Friday, September 06, 2013
Last week I explored the relationship between the stock market and the imminent US strike on Syria in response to allegations that the Syrian government recently used chemical weapons against their citizens. At that time the market appeared to be in a holding pattern, evaluating the situation but unwilling to make a move. However a lot has happened in the past week which has clearly influenced investors.
Earlier this week the Senate Foreign Relations Committee voted to give President Obama limited authority to use force against Syria. The resolution would limit strikes against Syrian forces to a period of 60 days, with the possibility of 30 more days after consultation with Congress, and it would block the use of American ground troops.
The vote of 10 to 7 by the Senate Foreign Relations Committee capped a day of fierce debate in both houses of Congress that indicated there is a widespread impulse to respond to the deadly chemical weapons attack but deep divisions over how much latitude the president should have to do so.
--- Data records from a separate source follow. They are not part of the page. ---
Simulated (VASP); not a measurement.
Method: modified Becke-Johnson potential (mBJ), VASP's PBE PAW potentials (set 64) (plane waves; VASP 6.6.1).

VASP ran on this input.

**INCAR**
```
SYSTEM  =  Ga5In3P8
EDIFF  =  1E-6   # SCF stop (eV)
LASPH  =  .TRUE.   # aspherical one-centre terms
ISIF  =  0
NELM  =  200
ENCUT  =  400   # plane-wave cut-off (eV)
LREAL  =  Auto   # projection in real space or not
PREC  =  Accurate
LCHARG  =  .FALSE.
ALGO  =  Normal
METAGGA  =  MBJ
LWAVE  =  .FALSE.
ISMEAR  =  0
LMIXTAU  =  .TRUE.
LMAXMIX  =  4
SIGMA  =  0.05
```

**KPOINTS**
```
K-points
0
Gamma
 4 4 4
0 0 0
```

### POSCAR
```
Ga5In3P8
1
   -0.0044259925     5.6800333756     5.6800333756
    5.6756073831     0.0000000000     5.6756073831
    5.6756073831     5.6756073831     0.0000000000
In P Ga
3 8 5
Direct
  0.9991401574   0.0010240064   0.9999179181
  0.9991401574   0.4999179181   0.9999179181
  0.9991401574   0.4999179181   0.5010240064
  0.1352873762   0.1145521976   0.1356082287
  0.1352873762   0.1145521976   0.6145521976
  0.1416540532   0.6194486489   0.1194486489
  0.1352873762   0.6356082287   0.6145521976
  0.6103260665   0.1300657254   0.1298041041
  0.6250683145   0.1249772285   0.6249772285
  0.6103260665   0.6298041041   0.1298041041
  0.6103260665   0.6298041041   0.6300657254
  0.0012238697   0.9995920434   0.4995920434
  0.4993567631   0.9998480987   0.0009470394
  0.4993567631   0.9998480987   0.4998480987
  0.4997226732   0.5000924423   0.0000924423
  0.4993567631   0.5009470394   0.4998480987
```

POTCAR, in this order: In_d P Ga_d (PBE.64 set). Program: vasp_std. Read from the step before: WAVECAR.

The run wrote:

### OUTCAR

The Obama administration said that while they expected the full Senate to vote next week, after Congress returns from recess, they did not think the House would act until the week after and were preparing for a prolonged debate. Senate leaders agreed on Wednesday night to hold a brief session on Friday to put the war resolution on the Senate’s calendar so the clock can begin counting down to a final vote toward the end of next week.
Secretary of State John Kerry argued the Obama administration’s case before the House Foreign Affairs Committee stating that extremist groups fighting against the Syrian government would become stronger if the United States did not carry out a military strike. Mr. Kerry said the United States had worked hard in recent months to persuade Arab nations and benefactors not to finance or arm the more extremist rebels who are battling Mr. Assad’s forces. But if the United States does not punish the Assad government, Mr. Kerry said, it is likely that some Arab supporters of the Syrian opposition will provide arms and financing to the best rebel fighters, regardless of whether they are extremists. “We will have created more extremism and a greater problem down the road,” Mr. Kerry said.
However, most world leaders do not believe that a US attack is the best course of action. UN Secretary General Ban Ki-moon has warned that any military strikes against Syria for an alleged chemical weapons attack are legal only in self-defense or if approved by the UN Security Council. Ban also cautioned nations such as the United States and France that may be considering such strikes that any "punitive" action taken against Syria could unleash more turmoil and bloodshed.
Pope Francis urged the world to abandon the "futile pursuit" of a military solution in Syria. "To the leaders present, to each and every one, I make a heartfelt appeal for them to help find ways to overcome the conflicting positions and to lay aside the futile pursuit of a military solution," Francis wrote in a letter to Russian President Vladimir Putin as the G-20 meeting got under way in St. Petersburg.
Russia opposes any outside military intervention in Syria's civil war and says it suspects the gassings were staged by rebels seeking foreign involvement in the conflict. Putin escalated concerns when he indicated in an interview that his country could send the components of a missile shield to Syria and the region if the U.S. attacks. U.S. Gen. Martin Dempsey, chairman of the Joint Chiefs of Staff, testified this week that the Russians might even replace any military assets the U.S. destroys in a strike. This raises the possibility of a "limited" strike on Syria turning into a proxy war between Russia and the U.S.
The United States also claims to have intercepted an order from an Iranian official instructing militants in Iraq to attack U.S. interests in Baghdad in the event the Obama administration launches a military strike in Syria.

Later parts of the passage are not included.